Driven by the low cost of solar PV and lowering cost of energy storage, Energy Communities are on the rise. Energy Communities cover aspects of collective action to reduce, purchase, manage and generate energy. As members of a community, consumers can share their self-produced energy with other members of the community. Doing so, consumers can achieve significant savings. Energy Communities involve major changes in the way the Energy value-chain is structured, and will push traditional players such as energy retailers and DSOs (Distribution System Operators) towards deep transformation.

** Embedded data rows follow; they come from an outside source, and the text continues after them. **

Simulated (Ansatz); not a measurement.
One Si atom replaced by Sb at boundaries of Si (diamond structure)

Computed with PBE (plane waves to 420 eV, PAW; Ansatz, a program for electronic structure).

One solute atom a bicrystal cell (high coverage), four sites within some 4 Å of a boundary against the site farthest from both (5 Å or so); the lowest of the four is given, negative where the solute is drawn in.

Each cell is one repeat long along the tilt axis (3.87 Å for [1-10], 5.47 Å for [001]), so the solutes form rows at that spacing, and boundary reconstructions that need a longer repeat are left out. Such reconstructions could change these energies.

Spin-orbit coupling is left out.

Drivers: fall of renewables and energy storage costs, ubiquitous digital capabilities
Solar photovoltaic (PV) will soon be the cheapest source of electricity: the average cost of solar PV fell by 61% between 2009 and 2015. Utility-scale solar installations cost today less than $1 per watt, and solar PV LCOE (Levelized Cost of Energy) is soon expected to range between €0.02–0.04/kWh, depending on geographies[1;2]. Residential PV installations cost today less than $3, with huge productivity gains to be expected in the upcoming years.
The PV hardware cost reduction was achieved through sheer scaling of PV production infrastructure. The same revolution is now coming to energy storage, as we see huge investments worldwide in battery facilities. Energy storage cost dropped from more than $500/kW.h in 2013 to ~$200/kW.h today, and is expected to reach less than $100/kW.h in 5 to 10 years. This creates room for new applications and business cases, as the Levelized Cost of Storage is better understood and compared to use-cases and their economics.
Last but not least, technological barriers to the Internet of Things (IoT) have dramatically been lowered: smaller, more powerful and affordable hardware, connectivity enablers and supporting tools such as big data frameworks and cloud-based infrastructure are now ubiquitous. This creates new opportunities for disruption, i.e. new drivers for transformations of a century-old industry: the Energy value chain.
As a result of the low-cost of Distributed Energy Resources (DERs), Energy Communities are being set up of multiple types. They can be local with physical boundaries, or virtual with a larger geographical scope. Energy Communities cover aspects of collective action to reduce, purchase, manage and generate energy. As members of a community, consumers can share their self-produced energy with other members of the community. Doing so, consumers can achieve significant savings. This is the main value proposition of Energy Communities and the main driver for change from customers point of view, although other drivers exist such as access to clean energy, social impact, independence from traditional utilities, etc.
In a nutshell: Energy is moving from a commodity value to an exchange value. Because of locally distributed resources (in space), and their varying availability (in time), consumers can leverage the community to make the most of DERs.
Multiple innovative players position themselves as actors of this transformation, with different strategic positions: end-customer solutions turned communities (e.g. Sonnen, Lumenaza), utilities solutions providers (e.g.Smarter Grid Solutions, Opus One Solutions), microgrid (e.g. Advanced Microgrid Solutions), or transactive energy players (e.g. Powerpeers, LO3 Energy, TransactiveGrid).
Impact on the Energy value chain
The above-mentioned players are inventing new models for generating and capturing value in the Energy value chain, selling smart DERs, community-based energy services, peer-to-peer energy trading platforms, etc.
This has a profound impact on the Energy value chain.
Distributed generation, mostly distributed solar, has already massively impacted generation-focused utilities (1). Increased self-consumption and community-based energy exchange now decrease revenues for both energy retailers (2) & DSOs (Distribution System Operators) (3).
But Energy Communities are also an incredible opportunity for established players. For retailers, Energy Communities are a great way to re-engage with their customers, by making customers become participative customers. For DSOs, local DERs can become a flexibility resource for active network management, thus reduction network CAPEX and OPEX costs. By doing so, retailers and DSOs can become enablers of change, reaping its benefits. In short, utilities need to embrace change, and do so rapidly. Indeed, because of network effects driven by Energy Communities, there will be in a not-so-distant-future strong first-mover advantages to offer energy & energy services.